The United Nations Food and Agriculture Organisation (FAO) in its recent report said one-third of the food produced in the world for human consumption is thrown away or lost, as well as the natural resources used for its production.
Food losses and waste amount to roughly USD 680 billion in industrialised countries and USD 310 billion in developing countries.
Save Food - a global initiative on food losses and waste reduction - aims to check the estimated 1.3 billion tonnes of food lost or wasted every year, with annual losses valued at nearly USD 1 trillion. The campaign currently has over 50 partners.
In developing countries, food losses hit small farmers the hardest, FAO stated. Almost 65 per cent of the losses happen at the production, post-harvest and processing stages.
However, in industrialised countries, food waste often occurs at the retail and consumer levels due to a "throw-away" mindset.
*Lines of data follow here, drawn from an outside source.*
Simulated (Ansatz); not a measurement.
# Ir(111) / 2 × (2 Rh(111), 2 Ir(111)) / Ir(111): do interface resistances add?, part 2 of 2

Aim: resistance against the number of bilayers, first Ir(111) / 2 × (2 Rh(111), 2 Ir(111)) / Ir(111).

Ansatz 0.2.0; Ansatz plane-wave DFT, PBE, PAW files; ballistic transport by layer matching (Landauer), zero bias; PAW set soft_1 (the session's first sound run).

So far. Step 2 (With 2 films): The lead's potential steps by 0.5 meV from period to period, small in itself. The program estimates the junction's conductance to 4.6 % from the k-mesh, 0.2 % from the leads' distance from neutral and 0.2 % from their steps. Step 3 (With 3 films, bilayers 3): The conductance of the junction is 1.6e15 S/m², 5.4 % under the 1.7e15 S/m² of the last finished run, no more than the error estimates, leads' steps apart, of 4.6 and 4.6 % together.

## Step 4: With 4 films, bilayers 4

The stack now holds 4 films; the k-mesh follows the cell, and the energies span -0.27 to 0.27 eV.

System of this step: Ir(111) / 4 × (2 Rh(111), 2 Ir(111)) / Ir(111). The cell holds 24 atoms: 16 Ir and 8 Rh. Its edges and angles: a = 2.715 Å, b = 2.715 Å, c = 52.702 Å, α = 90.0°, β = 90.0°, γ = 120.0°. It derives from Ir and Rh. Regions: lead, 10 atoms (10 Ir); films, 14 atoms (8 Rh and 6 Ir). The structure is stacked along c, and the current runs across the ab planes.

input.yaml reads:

Per capita waste by consumers is between 95-115 kilograms a year in Europe and North America, while consumers in sub-Saharan Africa and South-Southeast Asia throw away 6-11 kgs a year, the report said.
The UN official added, "the issue of adding value to food items is also important."
Replying to a query, Mohamed said UNEP is also focusing on reducing `dead zones` on ocean surface as a result of excessive fishing and climate change.
Dead zones on ocean surface are areas where fishery resources have depleted or died and, in some areas, even oxygen levels have nearly bottomed out.